Something I didn’t know until recently: Mexico City, which has more autonomy than it used to, is no longer in the Distrito Federal, which it had been since 1824. Two years ago, the federal government of Mexico signed off on a name change, which the city’s government had wanted, to simply Ciudad de México, abbreviated CDMX.
On Wednesday, December 27, Lilly and I flew to Mexico City, returning on New Year’s Day 2018 — or actually early January 2, since the return flight was late. We stayed at a hotel in the Zona Rosa, just south of Paseo de la Reforma, a major thoroughfare, but also within walking distance of the Roma neighborhood.
We spent our time as dyed-in-the-wool, first-time tourists, seeing impressive places and structures, visiting grand museums, walking along interesting streets, eating a variety of food, taking in as much detail as possible.
Considering that Mexico City is a vast megalopolis — all too apparent from the air as we arrived in the daylight and left at night — we experienced only the slimmest sliver. But an endlessly fascinating sliver.
Adding immeasurably to the trip was the fact that my old friend Tom Jones — known him nearly 45 years — was in Mexico City at the same time. In fact, I’d suggested the trip to him on the phone last summer, when I called him to hear about his experience in seeing the eclipse. He’d been a fair number of other places in Mexico over the years, more than I have, but not Mexico City, so he was open to the suggestion.
So the three of us went a lot of places together in the city. Tom has an impulse for photobombing.
The first place Lilly and I went, not long after we had arrived, was the enormous Zocalo (formally the Plaza de la Constitution), which was packed with holiday revelers enjoying a temporary ice-skating rink and amusement-park slides. We circumambulated the square, said to be the second largest in the world after Red Square, and spent some time inside the vaulting Catedral Metropolitana, which opens onto one side of the Zocalo.
The second day, with Tom joining us, was for large museums in the even larger Bosque de Chapultepec, the city’s equivalent of Central Park: the Castillo de Chapultepec, a grand palace along European lines and now a history museum; and the Museo Nacional de Antropologia, an epic museum devoted to the many and varied cultures of pre-Columbian Mexico (or more precisely, pre-Cortez).
All that makes for tired feet, so the third day was less intense. Even so, we got a good look at a small part of the charming Coyoacan neighborhood, which includes the Museo Frida Kahlo. The lines were too long to visit Frida, but not to get into the Museo Casa Leon Trotsky a few blocks away.

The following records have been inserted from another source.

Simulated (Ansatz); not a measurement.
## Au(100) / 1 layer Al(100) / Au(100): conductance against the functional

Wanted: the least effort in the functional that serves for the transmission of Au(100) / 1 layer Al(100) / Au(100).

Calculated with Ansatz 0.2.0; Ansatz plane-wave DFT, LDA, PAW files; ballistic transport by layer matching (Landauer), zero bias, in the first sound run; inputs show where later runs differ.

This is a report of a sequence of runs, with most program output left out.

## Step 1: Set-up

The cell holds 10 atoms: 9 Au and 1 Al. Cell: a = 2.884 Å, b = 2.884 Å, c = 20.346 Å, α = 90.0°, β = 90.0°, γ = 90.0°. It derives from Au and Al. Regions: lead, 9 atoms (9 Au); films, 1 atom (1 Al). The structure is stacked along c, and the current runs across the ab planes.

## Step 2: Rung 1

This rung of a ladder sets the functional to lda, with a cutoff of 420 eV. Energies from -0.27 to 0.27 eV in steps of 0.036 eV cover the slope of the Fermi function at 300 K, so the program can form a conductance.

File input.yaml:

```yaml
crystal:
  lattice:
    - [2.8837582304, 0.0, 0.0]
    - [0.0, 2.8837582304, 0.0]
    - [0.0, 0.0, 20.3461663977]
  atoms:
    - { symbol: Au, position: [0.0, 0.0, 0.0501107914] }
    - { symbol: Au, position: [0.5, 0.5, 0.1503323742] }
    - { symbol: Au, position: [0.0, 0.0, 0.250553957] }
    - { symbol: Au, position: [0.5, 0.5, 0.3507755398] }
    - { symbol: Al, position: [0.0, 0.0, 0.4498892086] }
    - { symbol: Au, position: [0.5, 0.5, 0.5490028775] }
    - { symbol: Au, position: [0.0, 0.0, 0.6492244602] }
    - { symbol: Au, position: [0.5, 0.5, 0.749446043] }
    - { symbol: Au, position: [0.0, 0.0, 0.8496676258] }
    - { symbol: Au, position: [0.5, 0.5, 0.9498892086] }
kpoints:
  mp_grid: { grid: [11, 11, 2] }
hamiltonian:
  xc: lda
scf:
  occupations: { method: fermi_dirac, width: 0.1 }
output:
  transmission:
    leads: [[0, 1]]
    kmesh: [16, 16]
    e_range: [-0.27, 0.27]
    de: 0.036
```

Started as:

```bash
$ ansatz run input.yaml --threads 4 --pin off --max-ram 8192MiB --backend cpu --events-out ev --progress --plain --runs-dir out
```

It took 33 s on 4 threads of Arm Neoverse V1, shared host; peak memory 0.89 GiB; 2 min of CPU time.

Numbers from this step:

The next day, December 30, was exhausting, but completely worth all the energy and money we spent, because we got to visit the renowned Teotihuacan, which is to the northeast of the city, in the State of Mexico, and climb its pyramids. From there, we went back into the city to see the Basílica de Nuestra Señora de Guadalupe — the Basilica of Our Lady of Guadalupe — a pilgrimage site I’ve been curious about since I encountered The Shrine of Our Lady of Guadalupe, Des Plaines.
And as if that wasn’t enough for a day, we returned to Castillo de Chapultepec on the evening of the 30th, along with four of Tom’s friends from Austin who were also visiting Mexico City, for an outdoor performance by the astonishingly talented dancers, singers and musicians of the Ballet Folklórico de México.
On the last day of 2017, we slept fairly late, but were out and about after noon, for a visit to the Palacio de Belles Artes, a striking building with art exhibits and some astonishing murals, especially the Diego Riveras. More Rivera murals were in the offing at the Palacio National, the last large site we visited.
We were tired on the evening of the 31st, but not too tired to walk a few blocks from our hotel to the Paseo de la Reforma. One of the city’s two main New Year’s celebrations was being held around the Angel de la Independencia, a famed gold-colored statue atop a tall column in the center of a Paseo de la Reforma traffic circle. The event featured live music by well-known (I was told) Mexican bands, a countdown just like at Times Square, except in Spanish, and then fireworks: a bang-up way, literally and figuratively, to start 2018.